In the Arlington Central Library (which had no Herman Melville available, I was almost speechless), I picked up George Will’s The Conservative Sensibility, a very good book about it’s subject (the history of the dichotomous philosophies of the classically liberal Founders and the modern liberal Progressives, a Madison vs Wilson view of the United States). (One of the north Arlington liberals saw me reading this book by the pool, and wasn’t so impressed. Still, it was better than the reaction to my copy of Mitt Romeny’s book!)
Two passages about the interaction of literature and politics caught my eye. First this, about T.R.

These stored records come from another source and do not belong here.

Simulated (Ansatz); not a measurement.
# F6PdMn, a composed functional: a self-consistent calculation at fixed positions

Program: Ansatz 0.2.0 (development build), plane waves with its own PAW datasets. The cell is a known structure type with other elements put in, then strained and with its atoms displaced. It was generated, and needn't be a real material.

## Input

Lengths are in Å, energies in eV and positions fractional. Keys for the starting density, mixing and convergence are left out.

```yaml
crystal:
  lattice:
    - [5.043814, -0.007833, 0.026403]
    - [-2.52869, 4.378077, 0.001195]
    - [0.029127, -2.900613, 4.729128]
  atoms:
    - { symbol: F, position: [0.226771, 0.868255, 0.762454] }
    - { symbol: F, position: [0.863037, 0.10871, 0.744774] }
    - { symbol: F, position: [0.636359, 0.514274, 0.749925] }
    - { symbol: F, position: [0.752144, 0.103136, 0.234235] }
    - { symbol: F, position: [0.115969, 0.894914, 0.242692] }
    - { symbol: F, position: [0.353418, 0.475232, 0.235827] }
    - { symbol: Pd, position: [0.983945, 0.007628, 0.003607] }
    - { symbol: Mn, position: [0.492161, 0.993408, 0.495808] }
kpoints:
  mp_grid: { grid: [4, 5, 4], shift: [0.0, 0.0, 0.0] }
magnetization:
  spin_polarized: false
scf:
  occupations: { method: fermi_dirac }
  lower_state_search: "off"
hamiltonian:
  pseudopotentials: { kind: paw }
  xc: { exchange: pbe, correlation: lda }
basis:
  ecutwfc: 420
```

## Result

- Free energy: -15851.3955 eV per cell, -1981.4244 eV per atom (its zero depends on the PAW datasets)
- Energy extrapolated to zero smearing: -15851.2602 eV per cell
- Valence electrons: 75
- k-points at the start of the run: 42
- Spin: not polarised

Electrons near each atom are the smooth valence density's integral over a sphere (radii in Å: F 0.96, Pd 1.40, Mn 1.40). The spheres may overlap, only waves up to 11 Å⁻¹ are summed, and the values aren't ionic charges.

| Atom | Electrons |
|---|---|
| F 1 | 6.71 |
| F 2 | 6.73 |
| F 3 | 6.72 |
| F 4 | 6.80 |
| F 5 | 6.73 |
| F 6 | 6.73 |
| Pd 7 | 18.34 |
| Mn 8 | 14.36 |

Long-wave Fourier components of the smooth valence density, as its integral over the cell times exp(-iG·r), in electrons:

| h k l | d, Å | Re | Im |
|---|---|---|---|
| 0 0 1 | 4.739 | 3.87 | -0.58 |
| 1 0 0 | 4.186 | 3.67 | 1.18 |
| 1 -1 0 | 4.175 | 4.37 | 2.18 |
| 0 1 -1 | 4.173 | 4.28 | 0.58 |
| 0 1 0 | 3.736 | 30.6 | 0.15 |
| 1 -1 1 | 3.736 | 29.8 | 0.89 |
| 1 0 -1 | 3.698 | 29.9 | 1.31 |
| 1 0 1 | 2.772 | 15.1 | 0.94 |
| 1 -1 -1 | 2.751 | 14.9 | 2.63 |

The twentieth century began for America with a bang, that of the assassin’s bullet that in 1901 put the boisterous Theodore Roosevelt, just forty-two, in the presidential chair that had been occupied by a notably sedentary man, William McKinley, who in 1896 had campaigned seated on his front porch in Canton, Ohio. Roosevelt was, as a contemporary said, “a steam engine in trousers.” This Harvard-educated patrician cowboy from Manhattan galloped into the Dakota Badlands wearing spurs and a pearl-handled revolver from Tiffany, and charged up San Juan Hill in a uniform from Brooks Brothers. He was the first president born in a big city, and the first known to the nation as an intimate—by his initials. A toothy grin crinkled his entire face as he lived life as “one long campaign.” Author of thirty-six books and 100,000 letters, the most intellectual president since John Quincy Adams sometimes read two books a day—some in Italian, Portuguese, Latin, Greek, or other languages he knew, and he could recite the entire “Song of Roland.” Just as he transformed himself from a frail asthmatic child too starved for breath to blow out his bedside candle, he transformed the presidency.
And then this splendid citation of The Girls of Slender Means, (one of Spark’s best books, incidentally); this is a good example of how ideas find their way into literature without being explicit.
Invocations of martial solidarity should grate on free people. In Muriel Spark’s 1963 novel Girls of Slender Means, the membership of a women’s club goes to Buckingham Palace to celebrate V-E day on May 8, 1945. They joined in “the huge organic murmur of the crowd,” in which “many strange arms were twined round strange bodies” and “many liaisons, some permanent, were formed.” Then tomorrow arrived. “The next day everyone began to consider where they personally stood in the new order of things. Many citizens felt the urge, which some began to indulge, to insult each other, in order to prove something or to test their ground.” Yes, where did they personally stand when the collective strenuousness of war subsided? Individualism must occasionally, in exigent circumstances, yield to solidarity fused by danger, as the New Deal faced. But such solidarity should not be a norm aspired to.
Will is writing, here, in the antithetical spirit to Roosevelt, and you may feel strongly about which of them you agree with, if either; but the important point is that both are able to think broadly about politics because of their immersion in literature as well as the other liberal arts.